Hi Alex,
Thank you for doing this. I am looking forward to STR-20, I have been wanting a clean-up in that area for years. Also STR-19 is well worded and looks mostly fine. I only have a comment on the last statement:
QEMU should also be able to act as the stub setup to pass IOREQ events to a separate vhost-user daemon as a stepping stone to a future Xen aware vhost-user stub program.
Xen can actually have multiple IOREQ servers running for the same domain. Given that the code for receiving IOREQs is minimal and easily portable, it would be better to make any other daemon a proper IOREQ server talking to Xen directly, rather than having to go via QEMU. The architecture would look cleaner and would lead to far better performance, removing a step in the hot path. In other words I think the vhost-user daemon should be run as its own IOREQ server.

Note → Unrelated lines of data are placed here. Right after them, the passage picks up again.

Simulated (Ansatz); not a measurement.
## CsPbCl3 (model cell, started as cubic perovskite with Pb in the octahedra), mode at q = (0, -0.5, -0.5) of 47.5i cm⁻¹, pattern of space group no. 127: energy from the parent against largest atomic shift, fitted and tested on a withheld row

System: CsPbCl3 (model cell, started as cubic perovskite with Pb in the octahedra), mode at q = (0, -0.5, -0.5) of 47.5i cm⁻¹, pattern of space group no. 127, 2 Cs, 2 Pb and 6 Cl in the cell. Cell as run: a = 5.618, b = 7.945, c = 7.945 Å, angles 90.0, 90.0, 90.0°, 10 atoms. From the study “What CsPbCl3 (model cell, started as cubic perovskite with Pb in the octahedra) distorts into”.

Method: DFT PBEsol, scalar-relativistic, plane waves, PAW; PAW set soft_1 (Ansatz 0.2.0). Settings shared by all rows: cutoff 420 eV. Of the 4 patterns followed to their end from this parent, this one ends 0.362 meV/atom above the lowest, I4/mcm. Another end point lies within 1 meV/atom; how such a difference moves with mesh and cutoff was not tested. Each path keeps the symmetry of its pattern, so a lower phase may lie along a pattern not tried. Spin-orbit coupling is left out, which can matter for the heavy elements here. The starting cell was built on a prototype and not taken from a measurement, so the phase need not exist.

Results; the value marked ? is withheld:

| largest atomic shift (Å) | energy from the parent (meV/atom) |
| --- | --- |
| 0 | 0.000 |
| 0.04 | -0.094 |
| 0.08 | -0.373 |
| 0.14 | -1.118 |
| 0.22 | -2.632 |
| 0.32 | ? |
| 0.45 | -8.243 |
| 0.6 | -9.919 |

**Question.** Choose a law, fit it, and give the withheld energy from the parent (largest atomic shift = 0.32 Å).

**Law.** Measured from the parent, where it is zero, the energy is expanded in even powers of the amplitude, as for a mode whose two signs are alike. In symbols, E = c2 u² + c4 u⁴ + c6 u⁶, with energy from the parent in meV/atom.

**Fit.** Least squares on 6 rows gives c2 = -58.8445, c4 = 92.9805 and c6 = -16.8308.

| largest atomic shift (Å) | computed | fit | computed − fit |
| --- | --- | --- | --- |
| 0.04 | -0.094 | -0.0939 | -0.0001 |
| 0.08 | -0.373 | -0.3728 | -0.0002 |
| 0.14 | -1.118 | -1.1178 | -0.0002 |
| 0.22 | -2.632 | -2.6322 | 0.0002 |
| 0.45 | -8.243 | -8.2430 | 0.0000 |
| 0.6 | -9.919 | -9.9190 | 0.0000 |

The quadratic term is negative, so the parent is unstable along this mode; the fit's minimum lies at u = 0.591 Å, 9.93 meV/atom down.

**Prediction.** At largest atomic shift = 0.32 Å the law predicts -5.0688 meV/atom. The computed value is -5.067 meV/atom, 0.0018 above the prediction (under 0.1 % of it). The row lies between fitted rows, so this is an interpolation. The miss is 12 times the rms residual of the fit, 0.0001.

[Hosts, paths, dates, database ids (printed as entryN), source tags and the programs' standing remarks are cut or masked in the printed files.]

On Wed, 4 Nov 2020, Alex Bennée via Stratos-dev wrote:
Hi Stefano,
I've re-written STR-19 (https://projects.linaro.org/browse/STR-19) now I have a hopefully better understanding of the relationship between IOREQ backends and how QEMU is launched with Xen. I see this approach as a stop-gap for testing additional virtio devices. Eventually we need to specify a new card for a Xen aware vhost-user launching stub that will link our hypervisor agnostic user-space daemons to the Xen specific virtio instance. I think we can hold off on that until we have a better idea of the sort of interface Xen and other type-1's need to provide for them.
I've also raised STR-20 (https://projects.linaro.org/browse/STR-20) to cover the work to fix up the current build and allow for using a leaner native qemu-system-aarch64 to be used instead of qemu-system-i386 and it's additional baggage. I have patches in train for that which I'll post soon.
Could you have a look over both for any obvious snafus?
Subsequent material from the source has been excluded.